General: Choosing a Language: Python solution for USACO Silver, Wormhole Sort

drugkeeper · November 30, 2022, 9:28am

In the guide it says: “We are not sure whether it is possible to modify the above approach to receive full credit (please let us know if you manage to succeed)! Of course, it is possible to pass this problem in Python using DSU (a Gold topic):”

With much help from pajenegod, I have succeeded in making python pass 10/10 testcases reliably (~3.7s/4s), using the above approach. I believe it could still be optimised further.

Here is the code:

def main():
	f = open("wormsort.in","rb")
	n,m = map(int, f.readline().split())
	loc = [*map(int, f.readline().split())]
	edges = [[] for _ in range(n)]
	weights = []
	lo,hi = 0, m - 1

	def valid(loc, minW):
		component = [-1]*n
		numcomps = 0
		for i in range(n):
			if component[i] != component[loc[i] - 1]:
				return False
			elif component[i] == -1:
				todo = [i]
				component[i] = numcomps
				for node in todo:
					for child, weight in edges[node]:
						if component[child] == -1 and weight >= minW:
							component[child] = numcomps
							todo.append(child)
				numcomps += 1
		return True

	for line in f:
		a,b,w = map(int, line.split())
		edges[a - 1].append((b - 1, w))
		edges[b - 1].append((a - 1, w))
		weights.append(w)
	weights.sort()

	while lo != hi:
		mid = (lo + hi) // 2
		if valid(loc, weights[mid]):
			lo = mid + 1
		else:
			hi = mid

	open("wormsort.out","w").write(f"{-1 if lo == 0 else weights[lo-1]}\n")

main()

Benq · November 30, 2022, 5:47pm

Cool, feel free to submit a PR with the updated code.

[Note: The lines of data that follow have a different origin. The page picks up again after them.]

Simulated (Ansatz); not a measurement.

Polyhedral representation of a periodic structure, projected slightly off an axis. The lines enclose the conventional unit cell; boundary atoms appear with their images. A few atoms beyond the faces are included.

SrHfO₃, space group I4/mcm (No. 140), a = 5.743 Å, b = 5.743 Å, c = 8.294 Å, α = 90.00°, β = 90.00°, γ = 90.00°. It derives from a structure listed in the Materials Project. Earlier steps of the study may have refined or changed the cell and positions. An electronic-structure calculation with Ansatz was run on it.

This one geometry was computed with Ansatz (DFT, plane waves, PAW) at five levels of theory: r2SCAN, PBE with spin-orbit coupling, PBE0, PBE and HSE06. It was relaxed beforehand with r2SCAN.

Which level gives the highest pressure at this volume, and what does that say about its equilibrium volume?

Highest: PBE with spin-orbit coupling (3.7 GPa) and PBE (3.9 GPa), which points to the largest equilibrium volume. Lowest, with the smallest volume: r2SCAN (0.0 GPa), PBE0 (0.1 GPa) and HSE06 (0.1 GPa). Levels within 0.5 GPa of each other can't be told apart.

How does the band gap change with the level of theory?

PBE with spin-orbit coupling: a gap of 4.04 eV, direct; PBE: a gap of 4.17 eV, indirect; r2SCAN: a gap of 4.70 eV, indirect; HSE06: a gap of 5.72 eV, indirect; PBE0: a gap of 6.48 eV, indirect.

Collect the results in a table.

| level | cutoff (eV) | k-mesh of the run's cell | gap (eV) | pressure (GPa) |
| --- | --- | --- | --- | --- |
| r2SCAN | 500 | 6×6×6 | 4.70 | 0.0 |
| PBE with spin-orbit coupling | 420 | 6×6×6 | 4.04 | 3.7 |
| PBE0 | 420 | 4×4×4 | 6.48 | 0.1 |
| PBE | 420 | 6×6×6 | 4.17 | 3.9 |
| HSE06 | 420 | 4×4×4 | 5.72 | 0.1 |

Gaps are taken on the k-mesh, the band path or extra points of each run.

I noticed the following optimizations compared to the guide solution:

Wrapping everything with main.
Using rb instead of r
Not reinitializing loc
if component[i] != component[loc[i] - 1] is checked within the first for loop instead of afterward
Only integers are sorted (rather than triples of integers).

Did I miss anything? There are some other changes to the code, but I don’t think they affect how fast it is.

Benq · November 30, 2022, 6:42pm

Minor thing: The code doesn’t actually output the correct answer if it is -1 and there is more than one edge.

drugkeeper · December 1, 2022, 3:01am

Hi Benq, thanks for looking at my solution.

The main bottlenecks in the original solution are:

valid() function
sorting the tuples

For the optimisations involved:

yes, this is faster
yes, reading and dealing with bytes is faster than strings, for example split() will be faster as well. But I/O isn’t really the bottleneck here.
reinitializing loc isnt really the bottleneck, does not affect the speed much
yes, the if check is there so that we can terminate early + we dont need to do 2 for loops. I think using if elif is faster than if if also.
yes, in fact this is quite a major speed up, as sorting tuples in python is slow. We only need to sort the weights

Some other optimisations (going from most to least important):

for the graph traversal: the original one given was slower, as it had to keep calling len() and it uses a while loop. A for-each loop is way faster here.
using 1 for-each loop (for line in f) to initialise everything. The other solution uses multiple for i in range loops which is slower. for-each loops are also faster than for i in range loops
using map(int, lst) instead of map(lambda x: int(x) - 1, lst), and then -1 at the end. This is because map(int) is faster than map(lambda x).

Here are some other optimisations(?) which I’m not too sure if it affects the solution:

checking for component[child] == -1 first during the “and” check, as I feel that it would have a higher chance of shortcircuiting the solution.
passing in parameters into valid(), not too sure if it increases the speed of reference.